2. The method of processing actions of claim 1,
wherein the step of extracting the spatiotemporal features is carried out by a module including at least one spatial graph convolutional layer and at least one temporal convolutional layer, and
the spatial graph convolutional layer performs node indexing along a feature channel axis, applies a fully-connected layer, aggregates vertices using a rank adjacency matrix, and applies an attention mask shared between frames.
3. The method of processing actions of claim 2, wherein the rank adjacency matrix generates a matrix in which: a distance between one node and another node is calculated for all nodes representing joints in input skeleton data; nodes are sorted in ascending order of the calculated distances; and a predetermined number of nodes adjacent to the one node are ranked in order of adjacency by a ranking metric.
4. The method of processing actions of claim 3, wherein the rank adjacency matrix generates a distance matrix by calculating a Euclidean distance between one node and another node for all nodes in an input frame and generates a matrix in which an adjacency ranking is obtained by ranking and filtering nodes based on a ranking metric in which a rank range is set based on the generated distance matrix.
5. The method of processing actions of claim 2, wherein, in the node indexing, the embedding of one-hot vertex indices is performed along a feature channel axis to aggregate joint features dynamically.
6. The method of processing actions of claim 2, wherein the attention mask learns a mask for each rank subset by applying attention before aggregating features and applies a static multiplication mask as an attention mask shared between frames.
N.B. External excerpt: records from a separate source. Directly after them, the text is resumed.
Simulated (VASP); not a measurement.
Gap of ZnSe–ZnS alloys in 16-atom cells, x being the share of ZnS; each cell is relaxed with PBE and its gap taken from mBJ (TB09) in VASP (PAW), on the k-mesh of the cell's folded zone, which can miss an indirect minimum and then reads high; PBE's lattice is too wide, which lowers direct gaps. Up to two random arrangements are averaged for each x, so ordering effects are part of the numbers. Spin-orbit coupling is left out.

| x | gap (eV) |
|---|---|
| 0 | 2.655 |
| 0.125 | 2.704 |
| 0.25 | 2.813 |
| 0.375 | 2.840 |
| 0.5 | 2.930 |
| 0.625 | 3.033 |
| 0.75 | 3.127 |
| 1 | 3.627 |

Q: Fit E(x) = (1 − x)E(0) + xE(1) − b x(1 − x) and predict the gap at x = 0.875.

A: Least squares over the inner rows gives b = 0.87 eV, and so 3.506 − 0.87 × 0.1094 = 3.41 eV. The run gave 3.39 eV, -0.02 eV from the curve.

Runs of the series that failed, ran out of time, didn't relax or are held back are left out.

7. The method of processing actions of claim 2, wherein the step of extracting spatiotemporal features is performed by a module consisting of three channel stages, each of which consists of four blocks, three blocks, and three blocks of a spatial graph convolutional layer and a temporal convolutional layer, including a total of 10 blocks.
8. The method of processing actions of claim 1, wherein the step of merging an object and vertices in an input frame is performed by the global averaging pooling (GAP), and the step of performing a classification task is carried out by applying the softmax.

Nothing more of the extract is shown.